Table 3 Robustness tests: FID and IS results of different duration times and noises on RAVDESS dataset

First of all, we study the effect between various levels of noise and quality of images. On RAVDESS dataset, we add different intensities of babble noises to voice with four Signal Noise Ratio (SNRs): 1 dB, 5 dB, 10 dB and 25 dB. The qualitative results for the experiments with added noise can be seen in Figs. 5 and 6. While the noise intensity is increased, we observe that the generated images are gradually to be blurry and unrecognizable. The reason may be that the useful features can be destroyed by noises as no identity and emotion information in noises. Moreover, the quantitative results of this experiment are reported in Table 3. We also observe that the FID and IS scores of various levels of noise gradually decrease, which are also consistent with the qualitative results.

Fig. 4
figure 4

Ablation experiments 2: generated images by four components that performed on the RAVDESS dataset. The red circle depicts the obscured and incorrect regions under analysis for different expressions

Fig. 5
figure 5

Robustness tests with female speakers: generated images by voices with different noisy conditions and duration times that performed on the RAVDESS dataset. The left side represents the noise levels, and the right side represents the emotion types. Each row represents the generated faces using one of the four noisy conditions with different duration times

Fig. 6
figure 6

Robustness tests with male speakers: generated images by voices with different noisy conditions and duration times that performed on the RAVDESS dataset

The effect of different audio durations on FE-GAN is then evaluated. We conduct experiment on 1 s, 3 s, 5 s and 10 s voice segments. We observe that the audio duration has obvious effect on the quality of the reconstructions, as shown in Figs. 5 and 6. The qualitative results show that a longer duration of the input voice can improve the performance. For example, when using 10 s voice segments (the 4th column in Figs. 5 and 6), the generated faces are seen to be more clear, recognizable and less background noises. Furthermore, the corresponding quantitative results are also shown in Table 3. We find that feeding longer audio segments as input leads to considerable improvement in the FID and IS scores, that is, reconstructed faces capture the personal attributes and emotions better, regardless of which of the levels of noise are added.
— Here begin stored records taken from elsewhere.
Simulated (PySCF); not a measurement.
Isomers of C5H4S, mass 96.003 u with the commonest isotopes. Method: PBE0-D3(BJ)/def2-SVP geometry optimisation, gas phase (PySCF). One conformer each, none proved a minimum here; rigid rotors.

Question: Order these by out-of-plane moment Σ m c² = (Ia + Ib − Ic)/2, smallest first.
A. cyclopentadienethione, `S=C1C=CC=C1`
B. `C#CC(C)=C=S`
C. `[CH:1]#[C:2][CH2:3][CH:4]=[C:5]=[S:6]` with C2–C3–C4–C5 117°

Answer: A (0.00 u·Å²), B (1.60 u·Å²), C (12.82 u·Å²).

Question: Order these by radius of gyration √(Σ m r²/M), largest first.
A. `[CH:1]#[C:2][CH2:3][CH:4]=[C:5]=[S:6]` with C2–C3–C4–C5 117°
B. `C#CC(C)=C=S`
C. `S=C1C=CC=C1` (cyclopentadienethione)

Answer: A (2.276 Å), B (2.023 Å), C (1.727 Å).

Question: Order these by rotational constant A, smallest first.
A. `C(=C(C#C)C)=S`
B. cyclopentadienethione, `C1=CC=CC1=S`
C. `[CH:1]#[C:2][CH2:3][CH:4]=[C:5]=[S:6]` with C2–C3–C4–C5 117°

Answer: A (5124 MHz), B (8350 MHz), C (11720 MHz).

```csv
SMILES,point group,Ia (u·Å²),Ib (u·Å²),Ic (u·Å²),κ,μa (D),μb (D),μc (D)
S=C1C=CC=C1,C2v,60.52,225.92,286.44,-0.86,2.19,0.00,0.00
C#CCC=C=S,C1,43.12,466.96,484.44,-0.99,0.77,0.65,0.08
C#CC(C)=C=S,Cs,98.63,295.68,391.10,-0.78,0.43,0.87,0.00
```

Besides, Figs. 5 and 6 also show qualitative comparison of the effect of gender. We find that the model is able to successfully capture the latent attributes like gender, reconstructing the facial image with different voices.

4.5 Comparison to state-of-the-art

To verify the effectiveness of our FE-GAN model, we compare with two state-of-the-art methods on RAVDESS and eNTERFACE datasets, say AC-GAN [14] and CGANs [12]. Table 4 shows the comparison results of FID and IS, and Table 5 shows results of identity classification accuracy.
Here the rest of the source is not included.